1 result for (book:sdpc AND heading:"part two chapter 6" AND stemmed:"inner sens" AND stemmed:exercis)
[... 9 paragraphs ...]
“Oh, that’s what the sense of outrage is about,” Rob said. He was really laughing now, and I sulked. I realized he was right the moment he spoke.
[... 10 paragraphs ...]
Your own subconscious is the fountain of your individuality and personality; from it springs your talent. When the ego becomes too concerned with daily matters, with worry, then it becomes far less effective. The freely working subconscious — or the inner you — is completely capable of taking care of all practical considerations and will use the ego as a tool to do so.
[... 1 paragraph ...]
Begin the yoga exercises and follow them faithfully. Your few experiments with autosuggestion upon falling asleep have been ego-bound. Think of this in terms of muscle-bound, and you will see what I mean. Be in a drowsy state and suggest, Ruburt, suggest — suggest, Joseph. Do not attempt to bully or command the subconscious. Joseph, if you are uncomfortable, I suggest you move to your sturdy old rocker.
[... 4 paragraphs ...]
The particular atmosphere surrounding your personalities just prior to the animals’ deaths was short-circuited and filled with inner panics. I do not want to hurt your feelings. This is, I’m sorry to say, a natural occurence often on your plane. The fact is that the animals caught your emotional contagion and, according to their own abilities, translated it for themselves.
[... 5 paragraphs ...]
The interior universe had its influence even as far as pets were concerned! The whole concept fascinated me. Seth showed us in the next session that not only animals but all living things had their primary existence in this inner world. He also carried on with his discussion of the ego and health, giving an excellent analysis of the ego’s relationship to the personality as a whole. I took what he said to heart and found myself opening up, becoming more free and creative. In this session, he also spoke about the consciousness of trees in such a way that I was never able to look at the trees outside of my window with the same old detachment. Through the sessions, the whole world seemed to come alive.

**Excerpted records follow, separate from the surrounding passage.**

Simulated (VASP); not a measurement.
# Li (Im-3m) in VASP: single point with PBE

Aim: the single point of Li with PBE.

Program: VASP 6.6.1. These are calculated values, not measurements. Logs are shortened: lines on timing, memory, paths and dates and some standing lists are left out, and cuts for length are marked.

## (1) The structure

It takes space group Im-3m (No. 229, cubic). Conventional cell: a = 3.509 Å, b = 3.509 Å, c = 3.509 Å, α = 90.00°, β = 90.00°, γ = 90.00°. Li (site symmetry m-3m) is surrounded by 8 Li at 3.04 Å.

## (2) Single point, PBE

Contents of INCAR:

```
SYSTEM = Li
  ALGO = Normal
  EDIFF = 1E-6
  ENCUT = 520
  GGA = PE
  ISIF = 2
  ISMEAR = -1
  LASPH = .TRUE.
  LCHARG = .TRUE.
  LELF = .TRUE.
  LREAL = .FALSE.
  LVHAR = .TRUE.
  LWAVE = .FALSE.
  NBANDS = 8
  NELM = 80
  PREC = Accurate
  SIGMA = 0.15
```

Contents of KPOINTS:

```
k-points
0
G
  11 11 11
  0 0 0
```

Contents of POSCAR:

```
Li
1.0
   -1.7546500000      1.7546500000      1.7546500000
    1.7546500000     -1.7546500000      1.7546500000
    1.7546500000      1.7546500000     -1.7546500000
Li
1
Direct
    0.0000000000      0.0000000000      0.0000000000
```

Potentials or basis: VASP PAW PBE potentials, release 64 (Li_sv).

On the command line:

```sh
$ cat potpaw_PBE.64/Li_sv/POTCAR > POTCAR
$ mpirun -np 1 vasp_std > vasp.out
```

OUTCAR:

Following Seth’s suggestions, Rob began doing a few simple yoga exercises, and the night before the eighteenth session he used self-hypnosis to relax his muscles. The results were so immediate and excellent, and Rob was so limp when he finished, that both of us were amused. He looked so like a before-and-after advertisement. Before he began the exercises, he was very uptight, with sore muscles and a repressive body pose. Afterward, he was like some happy rag doll. Seth began to comment on this in the beginning of the next session. As usual, he used our personal experience as a basis for some excellent information with great general application.
[... 3 paragraphs ...]
Very good, if you are referring to the hypnosis session. Your condition following this and your first exercise bout should show you how badly you were in need of the treatment. When I suggested that you dissociate, incidentally, I didn’t mean that you should break up into pieces. …
At times, the ego can hold you in a tight vice, which the dissociation breaks. This is what happened after your exercises. You have been doing very well … in allowing yourself psychic freedom. However, conscious fears cause the ego to tighten its grasp, and some effects of this nature were starting up. This is why I suggested the exercises at this time.
The fact that the fearful ego was beginning to tighten explains your reaction to the exercises. The ego can build up around the inner self like a glacier, and the exercises help melt it away. Even the prickles in your neck are like tiny picks chipping away at icy fears. … You were released so quickly as a result of the exercises that you didn’t know what had happened.…
[... 2 paragraphs ...]
The state of consciousness involved here is dull as compared to the highly differentiated human ability in many ways. However, in other ways, the experiences of the tree are extremely deep, dealing with the inner senses which are … also properties of treedom.
The inner senses of the tree have strong affinity with the properties of the earth itself. They feel their growing. They listen to their growing as you might listen to your own heartbeat. They experience this oneness with their own growth, and they also feel pain. The pain, while definite, unpleasant and sometimes agonizing, is not of an emotional nature in the same way that you experience pain. In some ways, it is even a deeper thing. The analogy may not be perfect, far from it, but it is as if your breath were to be suddenly cut off — in a manner, this somewhat approximates pain for a tree.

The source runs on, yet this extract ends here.